I think this is not necessarily a fundamentalist parent thing but more of a strict, "helicopter" parent thing. My guess would be that most fundamentalist families you know happen to enforce rigid rules.
I think this is not necessarily a fundamentalist parent thing but more of a strict, "helicopter" parent thing. My guess would be that most fundamentalist families you know happen to enforce rigid rules.
This I would agree with and if it is observed more with Christian families, that is probably because the rigid rules come from a common source.
My wife and I brought up our 3 kids in a Christian home, none have strayed as adults. I have found over the years dealing with many people, those who are weak, hypocritical Christians are more apt to have adult children who fall away from God. You reap what you sow.
My wife and I brought up our 3 kids in a Christian home, none have strayed as adults. I have found over the years dealing with many people, those who are weak, hypocritical Christians are more apt to have adult children who fall away from God. You reap what you sow.
I saw this attitude alot in Christian circles too. If you win the lottery and all your kids are not a disappointment to your expectations and especially if they all make you proud, you are quick to congratulate yourself on your own brilliance and moral rectitude and to judge other people with different outcomes.
I do not judge people anymore by their children because, Christians or not, I've seen far too many good parents produce demon seed and far too many indifferent to lousy parents produce wonderful children who go way beyond the moral, ethical and social accomplishments of their parents. I'm a nature over nurture kinda guy these days.
Not that parents don't have a huge role (mostly, "do no harm" and "be truly present and loving"), but children have free will, too, more and more as they get older, and parents do not control their children's choices, only influence them. And too many children resist their parent's influence -- even good influence -- because it gets all tangled up in their need to differentiate themselves as their own persons.
There's a common theme with religious families these days.
It's not just 'these days' - it's been happening for decades, perhaps even centuries.
My husband who is a 40-something, 'rebelled' against his families religion. He was not an 'active' rebel, just felt all the stuff being taught and believed was a bunch of non-sense and could not wait to be 18 and get away from it all.
And then there is his sister, who stayed with the religion, yet her kids want nothing to do with it.
Are more of today's kids turning away from religion (well, at least the monotheist religions)? Is that what is going on that gives the impression of this 'theme'?
Possibly so.
I do not judge people anymore by their children because, Christians or not, I've seen far too many good parents produce demon seed and far too many indifferent to lousy parents produce wonderful children who go way beyond the moral, ethical and social accomplishments of their parents. I'm a nature over nurture kinda guy these days.

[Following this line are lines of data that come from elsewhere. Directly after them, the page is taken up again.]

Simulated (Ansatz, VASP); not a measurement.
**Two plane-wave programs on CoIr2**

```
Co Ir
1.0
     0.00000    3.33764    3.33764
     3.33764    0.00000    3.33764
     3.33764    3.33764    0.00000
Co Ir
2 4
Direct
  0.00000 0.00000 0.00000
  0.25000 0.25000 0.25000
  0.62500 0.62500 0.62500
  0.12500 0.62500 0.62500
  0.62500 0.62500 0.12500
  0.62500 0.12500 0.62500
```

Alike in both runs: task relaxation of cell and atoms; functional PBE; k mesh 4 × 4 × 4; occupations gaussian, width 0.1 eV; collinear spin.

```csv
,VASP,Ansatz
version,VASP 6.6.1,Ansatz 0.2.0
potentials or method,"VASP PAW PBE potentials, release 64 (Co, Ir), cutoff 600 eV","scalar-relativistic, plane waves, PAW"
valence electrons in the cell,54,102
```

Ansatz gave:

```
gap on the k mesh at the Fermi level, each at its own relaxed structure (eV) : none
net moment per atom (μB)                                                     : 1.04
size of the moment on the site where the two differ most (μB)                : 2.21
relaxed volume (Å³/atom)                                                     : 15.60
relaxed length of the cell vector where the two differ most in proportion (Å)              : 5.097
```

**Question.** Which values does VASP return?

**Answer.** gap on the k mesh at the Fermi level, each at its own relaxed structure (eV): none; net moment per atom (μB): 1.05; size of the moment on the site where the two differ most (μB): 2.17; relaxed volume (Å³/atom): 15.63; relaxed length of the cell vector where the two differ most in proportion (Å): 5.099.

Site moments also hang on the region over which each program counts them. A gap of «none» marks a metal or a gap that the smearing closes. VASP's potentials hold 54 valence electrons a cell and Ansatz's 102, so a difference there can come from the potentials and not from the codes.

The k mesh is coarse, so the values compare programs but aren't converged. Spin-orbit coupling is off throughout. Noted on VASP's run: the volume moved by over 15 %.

Not that parents don't have a huge role (mostly, "do no harm" and "be truly present and loving"), but children have free will, too, more and more as they get older, and parents do not control their children's choices, only influence them. And too many children resist their parent's influence -- even good influence -- because it gets all tangled up in their need to differentiate themselves as their own persons.
Right on.
Also, grown kids continue to mature, to grow, etc. If someone had judged me on my kids when they were in their early twenties, I'd have been drawn and quartered on the town square, as the world's worst mom! Now that they are 31, 28, 26, and 24 they're great people - and getting better every day. Very responsible, little or no debt, great parents, building fine careers, etc. (Well, the jury's still out on that 24 year old but he's single and living in Austin - let's give him some room!)
I think the term "rebel" is a bit of a misnomer in this case.
I live in an area plagued by religious fundamentalism so I've known a lot of kids who had to grow up in a fundamentalist household.
Here are a few commonalities:
a) I could spot a female fundamentalist from a mile away. They almost have a uniform - hair in a bun, denim skirts down just past the knees, no make-up, no jewelry except for perhaps a necklace, zero skin showing even though women's tops almost always have a lower neckline than men's. Guys, of course, aren't forced into dress codes like women are. I mean, seriously, what teenage girl goes out to the mall with her hair in a bun?
b) They are forbidden to date and often have VERY strict rules regarding the opposite sex. Some parents go so far as to forbid their children to be with the opposite sex, even in groups, without adult supervision.
c) Televison and internet usage are kept to a minumum - and some parents I knew wouldn't let their kids around a computer unless they were strictly monitored. I don't mean to protect them from online predators, but to also "protect" them from alternative viewpoints. That's even assuming these parents allow a computer or a television in their home. Not all of them did.
d) A lot of going to church. I mean A LOT. Sometimes as much as 4 or 5 days a week.
e) Fundamentalist kids usually can't do what other teens do like go to movies, hang out with friends, talk endlessly on the telephone, have a social life, etc.
f) Books and music, again, highly censored and usually have to revolve around religion.
g) Home schooling ... many are, and that takes them out of mainstream life and destroys one of the biggest commonalities all kids have - school.
Now, I could go on, but I'll stop here just so I can continue with my point. At least anecdotally, I know that a lot of fundamentalist children are NOT little robots completely converted and controlled by their parents. They're teenagers filled with the same rebelliousness, hormones, and curiosity as all teens, and they absolutely HATE the rigid, almost despotic rules their parents have set for them.
You better believe they rebel - and a lot of them came to me when they wanted to stick it to their parents. I was more than happy to show a fundamentalist kid a good time, to show them what they're missing. No, not with booze, drugs, and sex. My goal wasn't to "corrupt" them or turn them to vice, but to simply inform them that, yes, there is a life outside of church and Bible reading.
These kids aren't rebelling against parental authority as much as they are rebelling for the chance to be normal.
In a typical household, a lot of the time teens rebel because they want the freedom to do questionable or even harmful things. Fundamentalist children just want to experience a somewhat normal adolescence. As such, they start out with a "normalcy deficit" and their rebellion involves just trying to break even.
You left out since their church teaches them to have a LOT of children they are now "Poor" and require support from the rest of us.